How to effectively retarget/port TVM to new AI accelerators?

Great to hear that the offloading feature is WIP!

I was wondering how does the API/interface with the device/compiler looks like? Is a library provided by the vendor of the accelerator required or just a cross-compiler for the accelerator and some communication API is enough?.

Looking forward to the RFC and the tutorial!

The graph partitioner will take the entire Relay graph representing the network and create subgraphs from that which can be compiled via your external compiler. You then need to create a pass which consumes that Relay subgraph and translates it to something your external compiler can understand and then compile (you can write this directly in TVM). src/relay/backend/contrib/dnnl/codegen.cc shows an example of this (although it sounds like your case may be a bit more complex).

Ok understood, I will have a look that the file that you mentioned.

I have one more quick question: is AutoTVM going to be supported to optimize offloaded operators?

It’s not something I’ve seen any proposals for yet. However, my assumption would be no because AutoTVM acts on TVM functions (that is, operators that go through TVM’s code generation).

For the detail about the API/interface for vendor compilers, it is suggested to take a look at the tutorial.
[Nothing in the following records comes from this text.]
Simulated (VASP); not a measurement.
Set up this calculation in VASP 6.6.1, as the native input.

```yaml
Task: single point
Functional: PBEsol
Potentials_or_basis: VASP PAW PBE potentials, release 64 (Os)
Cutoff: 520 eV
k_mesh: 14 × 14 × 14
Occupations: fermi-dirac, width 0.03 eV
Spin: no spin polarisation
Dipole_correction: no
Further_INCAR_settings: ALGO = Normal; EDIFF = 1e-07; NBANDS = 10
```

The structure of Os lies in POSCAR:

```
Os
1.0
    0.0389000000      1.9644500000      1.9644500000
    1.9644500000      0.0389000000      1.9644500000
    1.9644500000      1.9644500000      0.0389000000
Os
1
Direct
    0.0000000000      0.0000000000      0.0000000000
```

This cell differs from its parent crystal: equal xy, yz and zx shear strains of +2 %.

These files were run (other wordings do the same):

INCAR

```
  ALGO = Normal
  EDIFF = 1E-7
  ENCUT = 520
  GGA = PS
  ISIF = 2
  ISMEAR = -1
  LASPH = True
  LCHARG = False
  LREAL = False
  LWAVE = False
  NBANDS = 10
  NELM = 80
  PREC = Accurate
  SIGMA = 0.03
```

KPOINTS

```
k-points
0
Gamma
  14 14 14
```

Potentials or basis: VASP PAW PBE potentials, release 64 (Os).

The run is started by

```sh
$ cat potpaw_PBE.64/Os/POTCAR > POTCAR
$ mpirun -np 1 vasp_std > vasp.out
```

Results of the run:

For AutoTVM, we do not support auto-tuning for BYOC now. LIke @mbaret has mentioned, AutoTVM is targeting to TVM functions. One sentence for AutoTVM is: finding the best config from a tuning space defined in a given TVM schedule function (e.g., TOPI schedule). In other words, AutoTVM cannot figure out a tuning space if the schedule implementation is not in TVM schedule primitives.

In long term, we might plan to propose a representation for vendors to specify a tuning space so that we can leverage AutoTVM to tune the performance for external codegen as well, but we currently do not prioritize this task due to the lack of bandwidth and driving applications.

1 Like

Ok, now I see the challenge regarding the AutoTVM support.

Now, after looking at some answer from @tqchen in the following post, I was wondering what are the differences when it comes to retarget TVM in terms of use cases and effort to implement between using BYOC vs creating a new backend in the target/source/ directory?

One of the major difference is that BYOC allows vendors to only generate code (mainly wrappers) that can be understood by their own backends without really exposing the backend/library details. For example, you can register your contrib codegen to TVM and generate a wrapper conv2d_ to call your own library. And you create a simple runtime to interpret the generate artifact, when you see conv2d you will invoke your own kernel.

This is different from what we have under src/target/source which are TVM compatible codegen tools and the generated code can be understood by TVM runtime for execution. This is because we have all added the schedules and computes for such kernels.

I have a follow up question regarding BYOC.

If I create a wrapper to call a Conv2D from my own library, should I also implement all other operators required by my model as well? or the existing backends can generate the code as usual for the other operators?. In other words I am wonder how can I actually execute parts of a Relay graph using my own library (e.g., Conv2D operators) and the rest using standard backends (e.g., LLVM for ARM/x86). From the tutorial of BYOC this is not yet clear to me.

Thanks!

Yep, you can use both your own library and TVM codegen for the rest :slight_smile:

Ok thats great as this is of course what makes the most sense but I was not 100% sure :slight_smile:

Is there any example that shows how this looks like using an actual model lets say in Tensorflow? I guess question goes in the direction of if there is any concrete example that shows how the partitioning is used?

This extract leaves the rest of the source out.